Introduction

Made available UCL Week 10: 2 November 2021
Due UCL Week 12: 18 November 2021, 13:00 London Time.
This ICA consists of five questions, worth 50 points;
another 10 points will be given based on presentation, so that the total available points is 60.
This ICA is worth 30 percent of your grade for this module.
Many questions will require you to write and run R/Python code.
The ICA must be completed in R Markdown/Juptyer Notebook and typeset using Markdown with Latex code, just like the way our module content is generated. You can choose to use either R or Python.
Please hand in the html file and the Rmd/ipynb source file.
As usual, part of the grading will depend on the clarity and presentation of your solutions.
You are to do this assignment by yourselves, without any help from others.
You are allowed to use any materials and code that was presented so far.
Do not search the internet for answers to the ICA.
Do not use any fancy code or packages imported from elsewhere.

Plagiarism and collusion

Please familarize yourself with the following excerpt on plagiarism and collusion from the student handbook

By ticking the submission declaration box in Moodle you are agreeing to the following declaration:

Declaration: I am aware of the UCL Statistical Science Department’s regulations on plagiarism for assessed coursework. I have read the guidelines in the student handbook and understand what constitutes plagiarism. I hereby affirm that the work I am submitting for this in-course assessment is entirely my own.

Anonymous Marking

Please do not write your name anywhere on the submission. Please include only your student number as the proxy identifier.

Questions

1.) Empirical distribution [10 points]

Let \(X_1, \ldots, X_n\) be i.i.d. random variables all with cdf \(F\). Show that for every \(x \in \mathbb{R}\), we have

\[ \frac{1}{n} \sum_{i=1}^n \mathbf{1}[ X_i \leq x] \to F(x). \ \text{[5 points]}\]

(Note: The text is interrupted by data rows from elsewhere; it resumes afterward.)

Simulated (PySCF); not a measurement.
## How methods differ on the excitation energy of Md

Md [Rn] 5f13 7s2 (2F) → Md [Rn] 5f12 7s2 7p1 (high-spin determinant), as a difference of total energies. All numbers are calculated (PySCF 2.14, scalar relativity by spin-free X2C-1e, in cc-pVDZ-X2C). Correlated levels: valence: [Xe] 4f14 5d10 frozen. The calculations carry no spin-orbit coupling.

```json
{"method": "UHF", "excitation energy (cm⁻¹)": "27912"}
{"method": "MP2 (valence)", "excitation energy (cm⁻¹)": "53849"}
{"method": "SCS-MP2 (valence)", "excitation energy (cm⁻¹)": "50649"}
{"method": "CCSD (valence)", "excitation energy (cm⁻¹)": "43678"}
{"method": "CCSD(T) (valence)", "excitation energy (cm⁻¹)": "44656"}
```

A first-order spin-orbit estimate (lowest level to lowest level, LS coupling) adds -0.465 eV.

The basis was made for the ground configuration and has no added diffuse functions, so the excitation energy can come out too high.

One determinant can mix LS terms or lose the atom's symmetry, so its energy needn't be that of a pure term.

Demonstrate this fact by running simulations of a large number of random variables that are uniformly distributed in the unit interval \([0,1]\). [5 points]

2.) Generating random variables [10 points]

Show that if \(X\) is a continuous random variable taking values on \(D\) with a cdf that is strictly increasing on \(D\), then the random variable \(F(X)\) is uniformly distributed on the unit interval \([0,1]\). [3 points]
Show that if \(U\) is uniformly distributed in \([0, \tfrac{\pi}{2}]\), then \(\sin^2(U)\) has the beta distribution with parameters \((\tfrac{1}{2}, \tfrac{1}{2})\). [3 points]
Suppose that you have access to a true source of randomization given by say radioactive decay; that is, you have access to independent random variables that are exponentially distributed with rate \(1\). Show that you can generate random variables with the beta distribution with parameters \((\tfrac{1}{2}, \tfrac{1}{2})\). [2 points]
Demonstrate your procedure in the last question, by computer simulations, and plot a histogram of the results against pdf of the beta \((\tfrac{1}{2}, \tfrac{1}{2})\). [2 points]

3.) Random walk [5 points]

Let \(S_n = X_1 + \cdots + X_n\), where \(X_i\) are i.i.d. random variables, with \[\mathbb{P}(X_1 = 1) = \tfrac{1}{2} = \mathbb{P}(X_1 = -1).\]

Let \[L_n = \# \{ 1 \leq k \leq n : S_k >0\}.\] Demonstrate, by simulations, that \(L_n/n\) converges in distribution to the beta \((\tfrac{1}{2}, \tfrac{1}{2})\) distribution.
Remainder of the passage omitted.